I’ve noticed in a few situations where an ESXi host is marked as “unresponsive” or “disconnected” inside of vCenter due to issues occurring on that host (or connected hardware). This recently happened again with a customer and is why I’m writing this article at this very moment.
In these situations, usually all normal means of managing, connecting, or troubleshooting the host are unavailable. Usually in cases like this ESXi administrators would simply reset the host.
However, I’ve found hosts can often be rescued without requiring an ungraceful restart or reset.
In these situations, it can be observed that:
- The ESXi host is in a unresponsive to disconnected state to vCenter Server.
- Connecting to the ESXi host directly does not work as it either doesn’t acknowledge HTTPS requests, or comes up with an error.
- Accessing the console of the ESXi host isn’t possible as it appears frozen.
- While the ESXi host is unresponsive, the virtual machines are still online and available on the network.
In the few situations I’ve noticed this occurring, troubleshooting is possible but requires patience. Consider the following:
- When trying to access the ESXi console, give it time after hitting enter or selecting a value. If there’s issues on the host such as commands pending, tasks pending, or memory issues, the console may actually respond if you give it 30 seconds to 5 minutes after selecting an item.
- With the above in mind, attempt to enable console access (preferably console and not SSH). The logins may take some time (30 seconds to 5 minutes after typing in the password), but you might be able to gain troubleshooting access.
- Check the SAN, NAS, and any shared storage… In one instance, there were issues with a SAN and datastore that froze 2 VMs. The Queued commands to the SAN caused the ESXi host to become unresponsive.
- There may be memory issues with the ESXi instance. The VMs are fine, however an agent, driver, or piece of software may be causing the hypervisor layer to become unresponsive.

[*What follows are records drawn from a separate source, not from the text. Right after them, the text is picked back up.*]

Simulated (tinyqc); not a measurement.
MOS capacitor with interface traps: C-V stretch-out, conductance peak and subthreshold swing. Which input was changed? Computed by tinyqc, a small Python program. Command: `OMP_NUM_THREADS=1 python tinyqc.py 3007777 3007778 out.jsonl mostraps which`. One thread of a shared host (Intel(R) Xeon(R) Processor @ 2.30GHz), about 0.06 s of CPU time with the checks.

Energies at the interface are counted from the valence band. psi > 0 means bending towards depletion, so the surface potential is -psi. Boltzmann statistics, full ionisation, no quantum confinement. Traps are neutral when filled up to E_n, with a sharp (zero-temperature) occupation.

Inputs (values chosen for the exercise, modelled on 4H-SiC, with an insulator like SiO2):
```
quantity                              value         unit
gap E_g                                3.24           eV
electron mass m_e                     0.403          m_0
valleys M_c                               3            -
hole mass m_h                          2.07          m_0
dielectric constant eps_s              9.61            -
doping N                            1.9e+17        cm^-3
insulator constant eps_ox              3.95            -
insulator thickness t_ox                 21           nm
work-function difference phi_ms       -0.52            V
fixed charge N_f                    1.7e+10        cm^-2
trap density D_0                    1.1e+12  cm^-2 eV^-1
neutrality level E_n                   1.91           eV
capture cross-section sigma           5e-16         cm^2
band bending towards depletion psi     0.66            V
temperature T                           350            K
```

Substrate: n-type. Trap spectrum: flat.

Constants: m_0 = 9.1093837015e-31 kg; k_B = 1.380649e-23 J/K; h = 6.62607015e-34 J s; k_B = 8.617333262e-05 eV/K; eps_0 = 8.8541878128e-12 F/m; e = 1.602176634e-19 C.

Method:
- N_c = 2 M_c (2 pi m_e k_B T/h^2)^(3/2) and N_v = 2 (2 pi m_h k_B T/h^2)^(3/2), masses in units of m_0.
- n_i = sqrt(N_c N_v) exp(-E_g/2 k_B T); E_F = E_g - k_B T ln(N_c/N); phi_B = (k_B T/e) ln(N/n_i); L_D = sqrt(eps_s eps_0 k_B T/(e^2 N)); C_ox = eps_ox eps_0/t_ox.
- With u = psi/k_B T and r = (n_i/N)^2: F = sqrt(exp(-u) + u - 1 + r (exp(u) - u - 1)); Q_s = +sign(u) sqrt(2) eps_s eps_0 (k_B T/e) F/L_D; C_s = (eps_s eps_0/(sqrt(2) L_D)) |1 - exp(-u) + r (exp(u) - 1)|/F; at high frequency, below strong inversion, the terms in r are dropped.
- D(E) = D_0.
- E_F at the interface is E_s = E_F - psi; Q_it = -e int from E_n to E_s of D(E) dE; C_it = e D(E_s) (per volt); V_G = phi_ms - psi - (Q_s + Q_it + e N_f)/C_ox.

If there are storage issues, do what you can. In one of the cases above, we had to access the ESXi console, issue a “kill -9” to the VM, and then restart the SAN. We later found out there was issues with the SAN and corrupted virtual machines. The moment the SAN was restarted, the ESXi host became responsive, connected to the vCenter server and could be managed.
In another instance, on an older version of ESXi there was an HPE agentless management driver/service that was consuming the ESXi hosts memory continuously causing the memory to overflow, the host to fill the swap and become unresponsive. Eventually after gracefully shutting down the VMs, I was able to access the console, kill the service, and the host become responsive.